Bangladesh's garment industry, the backbone of the nation's economy, is teetering on the edge of a liquidity crisis, and the Bangladesh Garment Manufacturers and Exporters Association (BGMEA) has sounded the alarm.
The association has urged the government to release Tk 5,700 crore in cash incentives immediately, warning that delays are strangling factories and threatening export capacity.
The plea came during a tense meeting on Wednesday with Finance Minister Amir Khasru Mahmud Chowdhury at the Secretariat.
In a statement, BGMEA warned that the current backlog of incentives is pushing factories to the brink, threatening jobs and the nation's export earnings.
BGMEA President Mahmud Hasan Khan described the industry as being in a "fragile state," citing stalled incentives, acute working capital shortages, and persistent bureaucratic hurdles that are choking business operations.
Khan revealed that cash incentives for FY2025-26 remain mired in audit procedures at lien banks and Bangladesh Bank, leaving factories scrambling for survival.
He called for a shift from the slow quarterly release system to immediate disbursement upon application, warning that every day of delay threatens production and employment.
BGMEA Vice President Md. Shihab Uddoja Chowdhury highlighted another crisis point: loan rescheduling. While banks restructure loans to manage non-performing ratios, they often fail to provide the working capital needed to keep factories running.
He proposed a "win-win" approach, combining rescheduling with immediate working capital support - a recommendation the Finance Minister reportedly backed.

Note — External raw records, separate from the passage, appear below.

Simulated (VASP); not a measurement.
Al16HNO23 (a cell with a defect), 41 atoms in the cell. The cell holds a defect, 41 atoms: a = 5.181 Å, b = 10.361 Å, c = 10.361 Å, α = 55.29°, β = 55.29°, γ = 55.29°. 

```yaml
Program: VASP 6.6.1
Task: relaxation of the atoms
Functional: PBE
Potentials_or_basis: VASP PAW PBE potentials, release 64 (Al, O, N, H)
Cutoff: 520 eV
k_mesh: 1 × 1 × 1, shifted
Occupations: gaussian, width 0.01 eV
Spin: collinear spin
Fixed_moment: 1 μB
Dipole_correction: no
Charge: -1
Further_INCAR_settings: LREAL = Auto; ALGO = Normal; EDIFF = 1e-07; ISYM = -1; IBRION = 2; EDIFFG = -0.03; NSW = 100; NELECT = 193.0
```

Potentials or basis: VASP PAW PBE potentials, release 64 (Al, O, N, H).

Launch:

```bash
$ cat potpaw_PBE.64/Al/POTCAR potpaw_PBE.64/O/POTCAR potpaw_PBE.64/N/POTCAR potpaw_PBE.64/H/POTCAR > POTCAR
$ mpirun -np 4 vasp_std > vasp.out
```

Describing the sector as the "backbone of the economy," Finance Minister Amir Khasru Mahmud Chowdhury urged BGMEA to submit a detailed list of obstacles and actionable recommendations within a week, promising full policy support to remove bottlenecks and sustain growth.
The BGMEA delegation included Senior Vice President Enamul Huq Khan, Vice President (Finance) Mizanur Rahman, Vice Presidents Vidya Amrit Khan and Md. Shihab Uddoja Chowdhury, alongside several board directors.
President Mahmud Hasan Khan assured the Finance Minister that the association would submit concrete, practical recommendations to unlock production capacity and restore momentum to the sector.
The Finance Minister reaffirmed the government's commitment to the industry, pledging all-round support to protect jobs, stimulate growth, and keep Bangladesh's garment exports competitive on the global stage.